The Coffee Table-Movie Review -Unsettling, Nightmare Causing Horror--Not For Your Average Horror Fan-On DVD & VOD May 14, 2024

Original title: La mesita del comedor

Directed by Caye Casas
Written by: Cristina Borobia, Caye Casas
Starring: David Pareja, Estefanía de los Santos, Josep Riera, Claudia Riera, Eduardo Antuña
Spain I 2022 I Horror, Comedy I 90 minutes

This review has taken a considerable amount of time for me to finish. 

#1 I don't want to write any spoilers.       #2 It's been hard to get my mind back into the film.

I have been watching horror movies since I can remember, some of my earliest scares--like many kids of any generation would have to be the Wicked Witch & her flying monkeys from The Wizard of Oz. Others would be ghost stories I read or my older brothers telling me. Speaking of which, our father took us to see Jaws, I was 9 then.   

Not having access like we do now, where one can go online and check to make sure it's suitable for younger kids, we got in the car and headed to the theater. I had nightmares for days, possibly longer, because of one particular scene. When Richard Dreyfus has gone in the water and is looking at the wrecked ship at the bottom of the ocean a head pops out of an opening where the shark attacked the boat and one of its teeth broke off and remained in the opening. This would lead me to more movies and books as I grew up, wanting to explore that darker side of the brain. 

Maniac(1980) and The Human Centipede & France's Martyrs, not the North American remake, are very disturbing films, none of which I desire to visit again. 

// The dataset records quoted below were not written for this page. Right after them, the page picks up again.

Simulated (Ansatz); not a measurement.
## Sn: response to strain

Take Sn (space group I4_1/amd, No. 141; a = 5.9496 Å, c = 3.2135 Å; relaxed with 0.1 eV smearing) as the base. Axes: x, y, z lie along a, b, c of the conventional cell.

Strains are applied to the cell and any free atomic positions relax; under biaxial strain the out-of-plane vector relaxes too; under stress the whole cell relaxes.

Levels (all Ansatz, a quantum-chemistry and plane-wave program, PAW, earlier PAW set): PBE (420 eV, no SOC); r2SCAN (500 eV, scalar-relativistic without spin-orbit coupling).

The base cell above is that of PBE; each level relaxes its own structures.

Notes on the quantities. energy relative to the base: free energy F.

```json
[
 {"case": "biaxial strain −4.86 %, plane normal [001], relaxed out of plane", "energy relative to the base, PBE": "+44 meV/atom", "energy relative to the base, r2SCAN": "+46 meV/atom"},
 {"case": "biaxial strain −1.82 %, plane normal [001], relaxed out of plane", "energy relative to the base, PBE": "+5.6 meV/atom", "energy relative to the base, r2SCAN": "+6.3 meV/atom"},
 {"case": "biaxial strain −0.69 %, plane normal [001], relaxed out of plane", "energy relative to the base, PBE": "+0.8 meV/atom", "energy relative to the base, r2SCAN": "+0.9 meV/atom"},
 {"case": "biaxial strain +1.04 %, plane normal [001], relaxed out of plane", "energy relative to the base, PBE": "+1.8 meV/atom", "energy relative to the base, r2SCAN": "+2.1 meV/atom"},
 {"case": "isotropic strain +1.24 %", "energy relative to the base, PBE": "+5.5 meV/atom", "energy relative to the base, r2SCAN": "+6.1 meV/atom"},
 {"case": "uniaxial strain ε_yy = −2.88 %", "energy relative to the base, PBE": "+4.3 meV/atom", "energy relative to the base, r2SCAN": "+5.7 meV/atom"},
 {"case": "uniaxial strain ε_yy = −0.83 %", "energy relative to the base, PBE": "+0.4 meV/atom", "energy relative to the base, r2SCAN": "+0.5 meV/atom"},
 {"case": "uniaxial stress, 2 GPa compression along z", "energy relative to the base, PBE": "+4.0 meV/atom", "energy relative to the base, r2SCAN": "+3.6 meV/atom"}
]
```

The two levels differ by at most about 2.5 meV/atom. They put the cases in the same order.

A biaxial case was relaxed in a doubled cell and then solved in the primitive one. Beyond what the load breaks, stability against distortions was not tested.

That same feeling is shared with The Coffee Table, one of the most disturbing and unsettling movies I have ever seen, which took me two nights to finish. It's not because of the length, which is only 90 mins, it's because of what happens in the film.

The film starts out innocently enough, a young couple is having a look at furniture and we join them as they are discussing 'The Coffee Table', an argument starts over what the look of the table is, Jesús(David Pareja) thinks it's a great looking table, while his wife, Maria(Estefanía de los Santos), thinks the exact opposite and thinks it's very ugly and doesn't want it in the house. The lighting is very interesting in this scene as initially the light is mostly focused on the salesman but as the couple's argument goes on it focuses more on them but yet a singular light is on the sales floor around the three.

Maria(Estefanía de los Santos-above) tells the salesman that he is a poor salesman for trying to sell them such an ugly table and asks if he would keep it in his home.


Next, we see Jesús pushing, lifting, and tugging the unassembled table in a box, up many flights of stairs. He gets the bottom portion of the table assembled and goes to put the glass on top and realizes that there is a screw missing, yes he forgot to check before he started, lol.
Maria is overjoyed and in hysterics with laughter seeing this wonderful table that her husband demanded they get from the overly pushy salesman, has already begun to not be in his favor and even ridicules him. She has quite a sinister laugh.

She leaves Jesús with the table and their new son to his newfound love, The Coffee Table, before she exits she has another laugh at him. What happens next I will not ruin it for those of you who want to see it, but it is the point of the movie where I put it on pause until the following day.

Maria is going to the store to get a few groceries and a bottle of wine because Jesús's brother is coming with his new girlfriend who is quite younger than him. 

If that wasn't enough a young girl of 13 years, Ruth, has a crush on Jesús & even asks him when he is going to tell his wife about them. Harmless and cute at first, but she becomes adamant that they have an affair going on, which is another added stressful situation for the character of Jesús & kind of an alarming addition to an already unsettling movie.

Gala Flores-above as Ruth

All of this and what happened earlier in the film has an effect on the viewer, even someone like myself who has seen a lot of movies in my lifetime. The road that I went down with this movie came with a warning from the previous reviews and blurbs on the movie poster, but down that road I went even with all the warning signs. I was asked if I would like to review it, it definitely disturbed me and I am sure that is what the film intended to do.
This film gave me a very disturbing nightmare.
Viewers be warned!
I will say that David Pareja who plays Jesús, has one of the best poker faces in cinema, considering all that has and is happening around him.